Industrial control companies creating threat information sharing center
Private sector industrial control companies are moving to create an information sharing and control center to provide more protection against systemic cyber attacks on infrastructure systems from sophisticated malware, such as Flame, Duqu and Stuxnet.
The Industrial Controls Systems Information Sharing and Analysis Center (ICS ISAC) will provide deeper cross-industry alerting and threat communications among critical infrastructure companies, Chris Blask, ICS-ISAC chair told Government Security News in an interview. Blask is also the founder and chief executive officer at ICS Cybersecurity, Inc.
The ICS-ISAC was established by ICS Cybersecurity, but said it has support from industry organizations including SAIC, Yokogawa and Invensys.
Along with Blask, the ICS-ISAC’s managing council includes Sean McGurk, former director of the Department of Homeland Security’s Control System Security Program. McGurk recently joined ICS Cybersecurity and will lead policy development for the ICS-ISAC.
Vendors for control systems used in electric, water, gas, financial services, transportation and other vertical critical infrastructure sectors will increase collaboration on alerts and technical updates using the more horizontal, cross industry ICS ISAC, said Blask.
Stuxnet, Duqu and the recently-discovered Flame Cyber espionage weapon are the latest examples of the need for increased communications among infrastructure providers, he said. According to a recent DHS Control Systems Joint Working Group meeting, DHS officials said they had counted 106,000 incidents that led to more than 5,000 advisories in 2011.

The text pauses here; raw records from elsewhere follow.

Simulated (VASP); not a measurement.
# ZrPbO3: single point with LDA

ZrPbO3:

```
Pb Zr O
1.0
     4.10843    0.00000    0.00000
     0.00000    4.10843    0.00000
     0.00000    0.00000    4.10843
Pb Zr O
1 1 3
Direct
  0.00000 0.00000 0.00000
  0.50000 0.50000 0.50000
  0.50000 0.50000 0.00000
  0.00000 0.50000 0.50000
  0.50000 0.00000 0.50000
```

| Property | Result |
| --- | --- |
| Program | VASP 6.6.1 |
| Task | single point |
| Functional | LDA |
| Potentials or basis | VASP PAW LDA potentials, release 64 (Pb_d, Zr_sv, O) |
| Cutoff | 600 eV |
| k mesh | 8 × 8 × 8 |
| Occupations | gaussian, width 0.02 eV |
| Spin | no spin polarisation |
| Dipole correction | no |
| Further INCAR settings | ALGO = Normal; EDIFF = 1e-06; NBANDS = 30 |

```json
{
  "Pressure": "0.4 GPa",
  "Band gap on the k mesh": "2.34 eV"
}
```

Stuxnet and Duqu led to the recognition of broader systemic vulnerabilities within critical infrastructure and the supporting ecosystems, which have been until recently largely disconnected, according to ICS Cybersecurity. Addressing the resiliency of these systems must occur at technical, organizational and policy levels, it said.
The ICS-ISAC is currently holding working groups to establish process and communications infrastructure, said Blask. While individual critical infrastructure areas have their own information-sharing efforts, the ICS-ISAC will increase communications horizontally, across industries, he said.
Vendors or infrastructure control systems don’t necessarily know who their end customers are, he added, since the systems and software used in them are often sold through third parties, which complicates updates. Software and other security updates could be disseminated more efficiently using the ISC-ISAC, rather than relying on individual ISACS in each sector, he said.
The group has been working to establish its own infrastructure, holding its initial meetings and working group sessions online in April, he said.